Tagged with: assistive technology children kids Physical Activity research study
The concept of Physical Literacy has been presented and referenced in research literature for over a decade, but I was not familiar with it until recently. Physical Literacy is defined as, “the degree to which an individual demonstrates competency in a range of movement forms.” [i]
Patricia Maude expands the definition of Physical Literacy, calling it “the sum of movement achievements at each stage in a child’s growth and development; involving a totality of experience, particularly understanding movement and its applications.”[ii]
As a child, I did not have the complete movement experience that Ms. Maude writes about. I did not achieve typical phases of movement. For example, I did not stand alone as most children do at the age of 14 or 15 months old. I also did not learn how to walk alone, without the aid of assistive devices.
In her book, Physical Children, Active Teaching: Investigating Physical Literacy, Ms. Maude explains the developmental phases of movement and offers strategies to help children develop Physical Literacy. Physical Literacy involves developing specific movement patterns and skills. Examples of these patterns and skills include: rolling, jumping, climbing, or swinging.[iii]
In my own research on Physical Literacy, I came across two resources that are worth examining. One is a toolkit developed by Utah Olympic Legacy Foundation. The kit offers learning objectives and activities to help children develop Physical Literacy.
The second resource is a guide entitled Developing Physical Literacy: A Guide for Parents of Children Ages 0 to 12. The guide was developed by Canadian Sports for Life. It offers a framework to teach children fundamental movement skills at different developmental stages, and offers example activities to support the growth of Physical Literacy.
Canadian Sports for Life also offers resources for individuals with disabilities who want to engage in Physical Literacy and physical activity (http://www.canadiansportforlife.ca/athletes-disabilities/ltad-stages).

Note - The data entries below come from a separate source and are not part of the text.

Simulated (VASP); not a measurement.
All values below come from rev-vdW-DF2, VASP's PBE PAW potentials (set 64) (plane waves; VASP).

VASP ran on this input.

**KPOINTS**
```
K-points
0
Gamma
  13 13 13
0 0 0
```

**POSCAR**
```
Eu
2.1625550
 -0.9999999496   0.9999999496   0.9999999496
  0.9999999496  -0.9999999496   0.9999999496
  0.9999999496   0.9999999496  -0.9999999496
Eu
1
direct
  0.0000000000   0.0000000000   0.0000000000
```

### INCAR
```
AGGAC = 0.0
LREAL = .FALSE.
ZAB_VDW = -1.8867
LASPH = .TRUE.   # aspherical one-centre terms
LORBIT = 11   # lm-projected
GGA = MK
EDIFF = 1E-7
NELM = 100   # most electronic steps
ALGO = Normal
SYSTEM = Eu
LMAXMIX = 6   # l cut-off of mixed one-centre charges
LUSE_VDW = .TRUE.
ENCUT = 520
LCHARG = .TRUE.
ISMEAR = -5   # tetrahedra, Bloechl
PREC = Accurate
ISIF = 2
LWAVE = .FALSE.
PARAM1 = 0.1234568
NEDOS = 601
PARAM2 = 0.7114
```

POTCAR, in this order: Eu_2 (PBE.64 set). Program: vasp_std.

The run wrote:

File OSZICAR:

Because I am personally working to acquire new specific movement patterns in my walking program, I am learning about the importance of Physical Literacy and its applications to develop movement skills. The concept of Physical Literacy and the noted resources can also be used to help build the foundational skills that support both children and adults with disabilities to successfully participate in a variety sports and recreation opportunities.
— Kerry A. Wiley
[i] Chandler, T., Cronin, M., & Vamplew, W. (2002). Sport and Physical Education: The Key Concepts. London: Routledge.
Maude, P. (2001). Physical Children, Active Teaching: Investigating Physical Literacy. Philadelphia: Open University Press.
[ii] Maude, P. (2001). Physical Children, Active Teaching: Investigating Physical Literacy. Philadelphia: Open University Press.
[iii] Maude, P. (2001). Physical Children, Active Teaching: Investigating Physical Literacy. Philadelphia: Open University Press.